Various Lease Types
Absolute Net (True NNN)
Tenant pays a base rent plus ALL expenses associated with the property…even capital improvements! The NNN stands for net-net-net (taxes, insurance, & maintenance). Found most commonly in corporate retail leases and sale-leaseback transactions.
Triple-net (NNN)
Tenant pays base rent plus all operating expenses associated with the property. Typically excludes capital improvements. This means the tenant will be paying property taxes, insurance, and maintenance. Found in many retail property leases (i.e. Walgreens, O’Reilly’s, etc.), newer industrial properties, and single tenant buildings.
Double Net (NN)
Tenant pays a base rent plus their share of taxes and insurance. This can also be the tenant paying taxes and maintenance or tenant paying insurance and maintenance. Found occasionally throughout various property types.

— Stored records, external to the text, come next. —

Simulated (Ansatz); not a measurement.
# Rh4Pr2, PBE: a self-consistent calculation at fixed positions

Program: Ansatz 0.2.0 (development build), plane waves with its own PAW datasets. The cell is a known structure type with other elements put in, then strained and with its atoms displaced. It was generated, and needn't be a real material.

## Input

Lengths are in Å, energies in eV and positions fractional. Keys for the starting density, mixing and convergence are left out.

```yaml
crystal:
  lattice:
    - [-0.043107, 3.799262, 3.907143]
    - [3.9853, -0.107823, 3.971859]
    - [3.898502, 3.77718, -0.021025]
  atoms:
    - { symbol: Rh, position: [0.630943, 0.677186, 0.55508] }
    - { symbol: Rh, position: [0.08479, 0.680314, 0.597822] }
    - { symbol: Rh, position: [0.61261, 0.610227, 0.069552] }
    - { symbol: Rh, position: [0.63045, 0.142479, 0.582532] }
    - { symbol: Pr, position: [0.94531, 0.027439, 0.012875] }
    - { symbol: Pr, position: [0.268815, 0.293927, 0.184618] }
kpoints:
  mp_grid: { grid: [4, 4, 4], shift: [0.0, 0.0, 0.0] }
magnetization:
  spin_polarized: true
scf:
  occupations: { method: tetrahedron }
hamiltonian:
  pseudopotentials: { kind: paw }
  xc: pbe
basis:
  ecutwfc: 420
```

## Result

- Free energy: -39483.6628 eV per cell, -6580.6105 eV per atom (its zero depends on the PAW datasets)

Modified Gross (Mod Gross)
This is the most variable type of lease. Tenant typically pays a set rent plus some of the operating expenses. I see this most often as tenant paying rent plus utilities. This is a common lease structure for many, mostly smaller, properties from industrial, to office, to apartments.
Full Service Excluding Janitorial (FLSVEJ)
Tenant pays a set base rent plus any janitorial they may desire. Landlord pays all operating expenses of the property excluding janitorial. Found commonly in smaller office properties.
Gross (Full Service, FLSV)
Tenant pays a base rent which includes all expenses. Landlord is paying for all building operating expenses including janitorial service. Most common in larger, newer office buildings.